Barzilay’s team, according to the NIH, found that about 9% of young people were the target of cyberbullying, and these people were four times more likely to report having thought about or attempted suicide.

Jared Walczak, vice president of state projects at the Tax Foundation, noted that Maryland was the first state to implement social media and digital advertising taxes and that state law is still being challenged in court. .

Other states, both Democrats and Republicans, have since looked at these levies, either because they perceive corporations to be wealthy or because they disagree with certain policies. However, Walczak said Indiana’s bill presents a different, but not compelling, case.

“It’s a bit more like an excise tax, where it deals with an externality associated with social media and the tax, but the link is extremely weak,” Walczak told The Center Square. “Taxation is a very inefficient way for policy makers to address concerns about bullying.”

Prescott could not be reached for comment.

The bill also seeks to ban TikTok and WeChat, as well as any other mobile apps or websites created by ByteDance Limited or Tencent Holdings, their China-based developer, on state-owned or operated devices.

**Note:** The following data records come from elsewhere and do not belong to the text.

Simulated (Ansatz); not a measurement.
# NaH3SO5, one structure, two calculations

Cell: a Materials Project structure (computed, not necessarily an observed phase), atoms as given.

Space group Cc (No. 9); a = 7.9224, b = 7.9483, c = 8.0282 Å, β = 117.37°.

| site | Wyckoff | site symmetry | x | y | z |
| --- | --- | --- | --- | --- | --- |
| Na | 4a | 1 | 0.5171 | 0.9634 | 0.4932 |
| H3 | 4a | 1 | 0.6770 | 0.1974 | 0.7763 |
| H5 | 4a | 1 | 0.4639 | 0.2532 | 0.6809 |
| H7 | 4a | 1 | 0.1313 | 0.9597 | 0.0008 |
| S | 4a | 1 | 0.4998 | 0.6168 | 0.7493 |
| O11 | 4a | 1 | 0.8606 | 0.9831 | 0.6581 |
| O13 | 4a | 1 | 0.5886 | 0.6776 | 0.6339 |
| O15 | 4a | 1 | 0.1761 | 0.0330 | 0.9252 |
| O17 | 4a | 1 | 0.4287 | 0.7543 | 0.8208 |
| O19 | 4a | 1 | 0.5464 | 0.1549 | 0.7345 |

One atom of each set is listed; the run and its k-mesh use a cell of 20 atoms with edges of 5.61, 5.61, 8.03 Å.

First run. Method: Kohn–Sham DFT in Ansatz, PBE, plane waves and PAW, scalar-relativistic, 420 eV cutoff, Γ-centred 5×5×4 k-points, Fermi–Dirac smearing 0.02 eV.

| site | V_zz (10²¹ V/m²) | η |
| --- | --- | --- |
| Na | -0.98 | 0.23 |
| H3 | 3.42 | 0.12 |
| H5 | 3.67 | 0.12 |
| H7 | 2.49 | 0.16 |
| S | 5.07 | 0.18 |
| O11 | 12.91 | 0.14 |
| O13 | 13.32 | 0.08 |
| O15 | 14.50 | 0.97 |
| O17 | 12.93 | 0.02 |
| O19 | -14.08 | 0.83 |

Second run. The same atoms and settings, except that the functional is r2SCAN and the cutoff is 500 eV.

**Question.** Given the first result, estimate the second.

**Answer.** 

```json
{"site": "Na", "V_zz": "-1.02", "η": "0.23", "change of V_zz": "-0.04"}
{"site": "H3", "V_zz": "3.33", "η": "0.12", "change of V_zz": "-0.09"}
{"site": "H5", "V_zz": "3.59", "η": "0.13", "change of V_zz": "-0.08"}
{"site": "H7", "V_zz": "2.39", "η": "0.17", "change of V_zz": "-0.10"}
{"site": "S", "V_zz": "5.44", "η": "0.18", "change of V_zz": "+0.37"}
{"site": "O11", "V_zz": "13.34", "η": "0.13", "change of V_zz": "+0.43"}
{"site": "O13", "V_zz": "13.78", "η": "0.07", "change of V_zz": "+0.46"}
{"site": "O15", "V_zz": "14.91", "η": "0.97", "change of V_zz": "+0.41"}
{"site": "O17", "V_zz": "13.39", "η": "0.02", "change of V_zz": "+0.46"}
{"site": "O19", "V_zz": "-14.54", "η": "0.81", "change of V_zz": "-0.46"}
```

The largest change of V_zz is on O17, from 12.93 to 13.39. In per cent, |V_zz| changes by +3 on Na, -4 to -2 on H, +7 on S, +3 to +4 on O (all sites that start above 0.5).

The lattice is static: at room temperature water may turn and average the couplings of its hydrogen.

TikTok and WeChat are already banned on most state-controlled devices. The Indiana Office of Technology announced the decision last month. Craig Lubsen, director of communications and external affairs for IOT, said the department provides support to most state agencies.

“The decision was made as part of IOT’s regular security review of the system,” Lubsen said in an email. “IOT is constantly testing the state system and ensuring the integrity is intact.”

Prescott’s bill received first reading and was referred to the House Committee on Government and Regulatory Reform.